So What is a Christian

It gets harder every day to explain my spirituality to others. I am a follower of the Master Jesus, and an independent priest. But am I a Christian? Many would say no, because I have unorthodox beliefs.

C. S. Lewis argued, in Mere Christianity, that “Christian” should mean someone who claims to hold to the “Christian doctrine”. He was arguing against those who prefer to use “Christian” as a word meaning someone who is loving and charitable. Lewis would prefer us to say of a baptized scoundrel, “he’s a bad Christian” rather than “he’s not a Christian”.

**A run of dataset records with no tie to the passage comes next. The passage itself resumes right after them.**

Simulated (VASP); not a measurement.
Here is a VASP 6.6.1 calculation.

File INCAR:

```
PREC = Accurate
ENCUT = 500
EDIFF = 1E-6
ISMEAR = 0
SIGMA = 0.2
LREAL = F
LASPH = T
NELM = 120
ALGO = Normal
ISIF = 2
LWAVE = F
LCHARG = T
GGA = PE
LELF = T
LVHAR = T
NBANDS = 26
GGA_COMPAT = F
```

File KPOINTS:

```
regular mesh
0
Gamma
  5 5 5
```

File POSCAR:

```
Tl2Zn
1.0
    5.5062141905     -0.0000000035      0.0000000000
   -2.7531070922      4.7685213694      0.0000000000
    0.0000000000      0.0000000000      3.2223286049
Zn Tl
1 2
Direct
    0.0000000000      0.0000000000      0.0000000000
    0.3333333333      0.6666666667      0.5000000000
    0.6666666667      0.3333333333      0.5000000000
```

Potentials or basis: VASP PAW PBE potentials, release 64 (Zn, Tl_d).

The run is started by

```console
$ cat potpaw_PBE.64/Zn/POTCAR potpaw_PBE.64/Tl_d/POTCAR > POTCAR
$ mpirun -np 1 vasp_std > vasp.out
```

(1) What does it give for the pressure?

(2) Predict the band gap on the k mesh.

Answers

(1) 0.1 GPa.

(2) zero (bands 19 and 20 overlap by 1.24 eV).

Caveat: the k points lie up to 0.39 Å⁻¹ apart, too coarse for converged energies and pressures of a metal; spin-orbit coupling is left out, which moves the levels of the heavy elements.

But what, exactly, constitutes “Christian doctrine?” At one time, we could identify the earliest Christian creeds and doctrines and insist that a Christian must claim to believe them. But with the emergence of early Christian writings such as the Nag Hammadi texts, our view of what early Christianity looked like is changing. Early Christians were a much more diverse bunch than originally thought. From the very beginning, there existed apostolic groups with radically different notions of what Jesus message was.

I would tend to call myself a “gnostic” Christian, but this is misleading also. No Christian group actually called itself “gnostic”. This was a catch-all phrase for several groups that differed considerably with each other. There are a few common features of “gnosticism”, such as the emphasis on individual enlightenment, that are appealing. Then on the other hand are the strange cosmologies and a very negative attitude toward the material world.

“Mystical Christian”, “Esoteric Christian”, and “Hermetic Christian” are also possibilities, but seem to conjure up strange images in the modern mind.

So, what do you think is the best self-label for an “inner” Christian in the modern world?